I will certainly try this out as well to see if this helps but for some reason, I am just not getting positive results with this. I am thinking I am missing something. I reread all the posts to this thread. Would someone mind shedding some light on my scenario? I am sorry if some of this is repetitive.
What I have read about is some use "end of PV" nodes, use quiet nodes, comments about not running qsearch and just using the eval, and comments about comparing my results against results of a better engine. All of this confuses me
and makes me think my process is wrong.
Based on what I have read on the process on how to test, this is what I know and have done:
First, My qsearch is a plain fail soft - no delta pruning, no TT, etc.
I have engine version 1 and version 2. They played 64k games. Version 2 is a bit better than version 1 as it has the pawn parameters I wish to test and tune.
From these games, I extracted 8+ million positions, excluded opening book positions and positions when mate was found. The fen was saved with the game result (0 for black won that game, 0.5 for draw, 1 for white won).
I had the engine compute a K value. All the engine did was load each FEN (and the game result), run qsearch, get the returned score, store it and the result into a vector, and once all fens were searched, I calculated a K with minimal E.

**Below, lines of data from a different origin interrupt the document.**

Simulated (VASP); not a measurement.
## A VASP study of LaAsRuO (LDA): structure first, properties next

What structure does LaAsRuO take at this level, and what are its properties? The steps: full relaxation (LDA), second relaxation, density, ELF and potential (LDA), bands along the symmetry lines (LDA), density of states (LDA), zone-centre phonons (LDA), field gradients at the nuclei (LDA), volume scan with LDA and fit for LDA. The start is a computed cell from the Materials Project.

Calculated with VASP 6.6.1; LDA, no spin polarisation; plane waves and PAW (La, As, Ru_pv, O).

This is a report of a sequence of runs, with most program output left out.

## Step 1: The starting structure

So far, at no point did I compare anything with the real scores from the real games that were played or any other scores from other engines.
Next, I used the gradient search (local search seems to be another name used) to tune a few values.
First, with K set (as discovered in a previous paragraph), I'd qsearch all the positions again with all the eval parameters at their "base" settings. The E determined here is now the best E.
Second, I'd have eval-param1 increased by 1, qsearch all the positions, and using all the new returned scores and the known K, I could determine a new E and if it is better than the best E.
Third, based on if a new best E was found or not, I'd either decrease eval-param1 or move onto the next eval-param while saving the new best E.
This would repeat until all parameters were tested in a round and there was no improvement on E. The final tuned parameters, I'd then set into the eval function as the new base/default values and then play the engine against a previous version but do not have a winning engine.
That's the process. Am I missing something? Should I compute K from the scores from the real games first? Should I only tune parameters when my engine loses to the older version? Etc.?
Thank you